Human Trafficking is among the largest and fastest growing criminal businesses. The United Nations estimates it is a $32 billion industry that encompasses sex and labor slavery across the globe. The average age of entry into the commercial sex trade is 13 years old. Of the 459 investigated and confirmed U.S. sex trafficking survivors from 2008 to 2012, more than half were 17 or younger, according to the U.S. Department of Justice.

Many children who end up being sexually trafficked often have predictive factors in their past. The two most common are runaways and survivors of childhood sexual abuse. Childhood sexual abuse many times causes “early sexual debut” and traffickers pick up on this easily. But, experts warn, its not only troubled kids who become victims.

Victims can come from two loving parents. They may have good grades in school. A well-formed and carefully-placed compliment given by a trafficker and BOOM! A young girl is drawn into a life of horrors. It is common understanding among pimps, if the girl blushes, looks down, doesn’t respond in a powerful voice – psychologically, she’s an ideal victim.

Where does this happen? At gas stations, malls, schools, public bus systems, ball games, community parks, at a friend’s house, movie theaters, or just bumping into someone on the street.

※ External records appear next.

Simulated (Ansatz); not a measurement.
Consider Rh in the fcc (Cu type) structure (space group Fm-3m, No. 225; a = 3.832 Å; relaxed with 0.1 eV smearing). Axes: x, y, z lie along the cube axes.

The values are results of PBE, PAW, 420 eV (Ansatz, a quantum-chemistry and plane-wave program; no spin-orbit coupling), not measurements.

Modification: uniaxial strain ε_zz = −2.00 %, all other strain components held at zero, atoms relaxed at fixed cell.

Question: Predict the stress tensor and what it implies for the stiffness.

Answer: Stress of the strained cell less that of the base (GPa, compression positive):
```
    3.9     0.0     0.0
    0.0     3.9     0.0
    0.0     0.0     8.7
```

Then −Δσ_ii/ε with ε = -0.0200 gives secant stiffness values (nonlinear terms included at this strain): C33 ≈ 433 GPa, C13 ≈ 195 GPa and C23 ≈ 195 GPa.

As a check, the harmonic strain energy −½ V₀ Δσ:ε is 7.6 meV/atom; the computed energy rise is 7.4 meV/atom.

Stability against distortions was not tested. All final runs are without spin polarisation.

So, how does this evil thrive? Simply stated… supply and demand!

When demand diminishes for a commodity, the supply will also diminish. The demand for self gratification drives the sex industry. Labor trafficking is driven due to the willingness of some to maximize profits by minimizing the cost of labor, in order to meet the inexhaustible demand for cheap goods and services.


The Micah Movement recognizes our biblical responsibility to advocate for those held in chains of trafficking. We agree with the position of The Wesleyan Church (Church and Culture, Wesleyan Publishing House, p.15) by :

Praying earnestly for the end of human trafficking.

Becoming aware of what is happening within our own countries.

Raising awareness about human trafficking and potential Christian responses, availing ourselves of training materials such as the “Hands that Heal” resources available through World Hope International and providing leadership in the capacity.

Providing avenues of healing to trafficked survivors.

Advocating on the part of the victims of human trafficking, as well as for laws that need to be enacted to end human trafficking.

Preaching on the issues related to human trafficking, particularly as it relates to the demand in sex trafficking for pornography, Internet porn, entitlements to abuse those of lesser status, etc.

Supporting the prosecution of buyers and consumers of trafficked persons.


The numbers bear out how big a problem human trafficking is worldwide. Polaris compiled these statistics from 2007 government data and nonprofit research. Experts say the situation is likely worse today.

  • 20.9 million – People in modern day slavery across the world.
  • 2 million – Children exploited by the global commercial sex trade, every year.
  • 800,000 – People trafficked across international borders every year.
  • $32 billion – Total yearly profits generated by the human trafficking industry

Sources: Polaris Project, U.S. State Department, International Labor Organization


God Is A God of Justice Who Hates Injustice.

  • The Lord is righteous and loves justice (Psalm 11:7, Isaiah 61:8).
  • All God’s ways are just (Deuteronomy 32: 4, II Chronicles 19:7).
  • He blesses those who maintain justice (Psalm 106:3).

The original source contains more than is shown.